DBA’s stated goal was to outlaw wage exploitation. Public contracts typically are awarded to the lowest bidder. This legislation directed government agencies to employ contractors paying “fair” wages rather than those who competed by hiring cheaper labor. In 1964 the Act was modified to include fringe benefits in the calculation of prevailing wages.
The threshold for application of the DBA when it was passed in 1931 was set at $5,000 of federal spending. It was lowered to $2,000 in 1935 and has not been changed since! As a result, the administrative burden of the DBA is imposed on extremely small projects. This problem is compounded by the fact that many federal funding programs pay a small percent of the cost of state and local construction projects and application of the DBA to these projects results in increasing their cost as well.
According to the U.S. Chamber of Commerce, DBA wages cost taxpayers over $1 billion annually, in addition to the $100 million in government administrative costs per year. Davis-Bacon also creates unnecessary regulatory paperwork costing construction companies $190 million annually. DBA also forces state and local governments to pick up the cost of artificially high union-scale wages for construction projects in which any federal money is involved.
Repeal of the Davis-Bacon Act would spur local economic growth by making it easier for state and local governments to fund federally subsidized projects such as school construction and improvements to the transportation infrastructure. Davis-Bacon repeal also would create an estimated 31,000 new construction jobs and remove a barrier that keeps many smaller and minority owned construction firms from bidding on federally funded construction projects.
The DBA was enacted before the Fair Labor Standards Act and the National Labor Relations Act rendered it unnecessary and superfluous. Further, a 2011 study by the GAO found serious methodological flaws in Department of Labor wage calculations under DBA. This law clearly violates the equal protections clause in the Constitution by favoring one class of workers over another. But the political power of organized labor in the construction trades has made repeal of one of their legislative crown jewels a dangerous policy for elected officials to pursue.
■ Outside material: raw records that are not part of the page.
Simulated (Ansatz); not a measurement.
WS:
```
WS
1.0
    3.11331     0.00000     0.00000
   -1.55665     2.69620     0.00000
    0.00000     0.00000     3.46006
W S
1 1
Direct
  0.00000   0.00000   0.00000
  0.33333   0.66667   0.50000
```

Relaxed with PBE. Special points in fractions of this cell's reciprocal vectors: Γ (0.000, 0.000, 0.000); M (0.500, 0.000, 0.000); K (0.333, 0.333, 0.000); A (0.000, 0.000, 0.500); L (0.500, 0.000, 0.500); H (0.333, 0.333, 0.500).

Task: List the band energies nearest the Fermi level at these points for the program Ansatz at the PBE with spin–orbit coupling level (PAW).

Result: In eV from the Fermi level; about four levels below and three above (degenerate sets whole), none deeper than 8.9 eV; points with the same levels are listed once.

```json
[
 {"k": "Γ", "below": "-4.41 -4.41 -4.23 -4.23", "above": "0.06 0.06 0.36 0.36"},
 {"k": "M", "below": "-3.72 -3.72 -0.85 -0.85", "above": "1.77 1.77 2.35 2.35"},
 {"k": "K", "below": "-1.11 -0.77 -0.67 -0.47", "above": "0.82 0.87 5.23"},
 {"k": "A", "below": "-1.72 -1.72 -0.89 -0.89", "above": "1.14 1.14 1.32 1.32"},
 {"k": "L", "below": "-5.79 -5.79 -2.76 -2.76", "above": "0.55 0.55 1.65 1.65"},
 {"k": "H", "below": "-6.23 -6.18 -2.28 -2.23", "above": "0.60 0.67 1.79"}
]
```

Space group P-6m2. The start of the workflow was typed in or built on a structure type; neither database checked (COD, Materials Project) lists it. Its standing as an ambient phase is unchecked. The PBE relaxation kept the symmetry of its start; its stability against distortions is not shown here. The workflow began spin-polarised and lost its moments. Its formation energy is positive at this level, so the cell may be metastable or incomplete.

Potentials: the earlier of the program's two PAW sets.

Imagine for an instant if we applied DBA rules to other areas of our economic life, such as our consumer purchases at Wal-Mart, which is by far the nation’s largest retailer. From its founding and into the late 1980s, Sam Walton trumpeted products “made in America.” But he found that consumers did not care, and simply preferred lower cost items. Today over 80% of non-perishable items sold in Wal-Mart are sourced from abroad where lower labor costs make them cheaper than high wage American products. It’s time to apply the same standards to public works projects as the public applies to its own purchases.